If you and your friends stopped by a bar after work for a couple of drinks, you may have nursed two beers over the course of the evening. Then you may have eaten pretzels and drunk water. When it’s time to drive the few kilometres home, you may figure you’re fully functional. However, this assumption—if inaccurate—can be extremely costly.
Drunk driving laws in British Columbia are some of the strictest in the country. In many provinces, the maximum legal blood alcohol concentration (BAC) is 0.08. However, in British Columbia, you can face serious penalties if your BAC is just 0.05—and novice drivers can face penalties for having any trace of alcohol in their system.
There are many misconceptions floating around about tricks to sobering up. If you get behind the wheel after drinking, it’s important that you know the facts:
- Coffee won’t help. Drinking coffee (or other caffeinated beverages) may make you feel more alert when you’re drunk—which counteracts the sedative effect of alcohol. However, it does nothing to rid alcohol from your blood stream or reduce your impairment.
- Water helps, but not the way you think. Drinking alcohol makes your body dehydrated. Therefore, drinking water in tandem with alcohol helps to prevent dehydration. In addition, drinking water over the course of a night of drinking will help you to avoid a hangover the following day. However, it does nothing to expedite the flushing of alcohol from your system.

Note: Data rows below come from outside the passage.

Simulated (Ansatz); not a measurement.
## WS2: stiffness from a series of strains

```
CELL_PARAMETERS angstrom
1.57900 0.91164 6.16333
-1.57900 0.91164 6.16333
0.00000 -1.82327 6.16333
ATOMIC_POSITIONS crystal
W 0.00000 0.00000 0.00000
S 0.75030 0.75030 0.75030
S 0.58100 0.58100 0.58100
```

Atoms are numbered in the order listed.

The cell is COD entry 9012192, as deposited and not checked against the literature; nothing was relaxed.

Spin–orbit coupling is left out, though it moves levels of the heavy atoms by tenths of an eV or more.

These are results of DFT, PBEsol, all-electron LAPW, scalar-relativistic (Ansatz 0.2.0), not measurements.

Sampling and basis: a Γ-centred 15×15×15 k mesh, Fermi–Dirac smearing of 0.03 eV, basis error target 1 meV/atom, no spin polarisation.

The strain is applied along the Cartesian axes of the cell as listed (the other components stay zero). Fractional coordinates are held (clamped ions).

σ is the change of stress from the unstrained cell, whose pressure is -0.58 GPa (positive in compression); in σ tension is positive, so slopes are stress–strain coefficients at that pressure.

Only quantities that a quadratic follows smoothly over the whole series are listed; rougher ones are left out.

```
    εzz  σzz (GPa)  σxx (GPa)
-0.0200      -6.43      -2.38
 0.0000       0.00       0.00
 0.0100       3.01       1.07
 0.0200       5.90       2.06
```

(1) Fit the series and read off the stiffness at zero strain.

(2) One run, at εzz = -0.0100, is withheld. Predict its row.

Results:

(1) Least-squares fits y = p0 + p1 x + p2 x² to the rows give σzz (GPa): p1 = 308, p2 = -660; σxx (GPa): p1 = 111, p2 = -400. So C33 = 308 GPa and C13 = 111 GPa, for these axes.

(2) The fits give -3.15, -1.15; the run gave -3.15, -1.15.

- Eating can help somewhat, but only if you time it properly. Many people believe that eating bread and other carbohydrates can serve as a sponge to “absorb” the alcohol. This isn’t actually how it works. However, having some food in your stomach before you start drinking could slow down the absorption of alcohol in your system—which can help you avoid sudden impairment. Nonetheless, eating food after you’ve been drinking does nothing to make you sober.
- The “one drink per hour” rule doesn’t work. There is a commonly held notion that by spreading your drinking out over the course of the evening, you can avoid getting drunk. The amount of time it takes to metabolize alcohol varies from person to person. For the average 73-kilogram man, one 12-ounce bottle of beer takes two hours to metabolize. Therefore, for the average person, drinking more than one drink every two hours may increase your chances of getting drunk.
Don’t let a carefree night out with friends end in criminal charges. Knowing the facts about how alcohol works in your body can help keep you and your friends safe.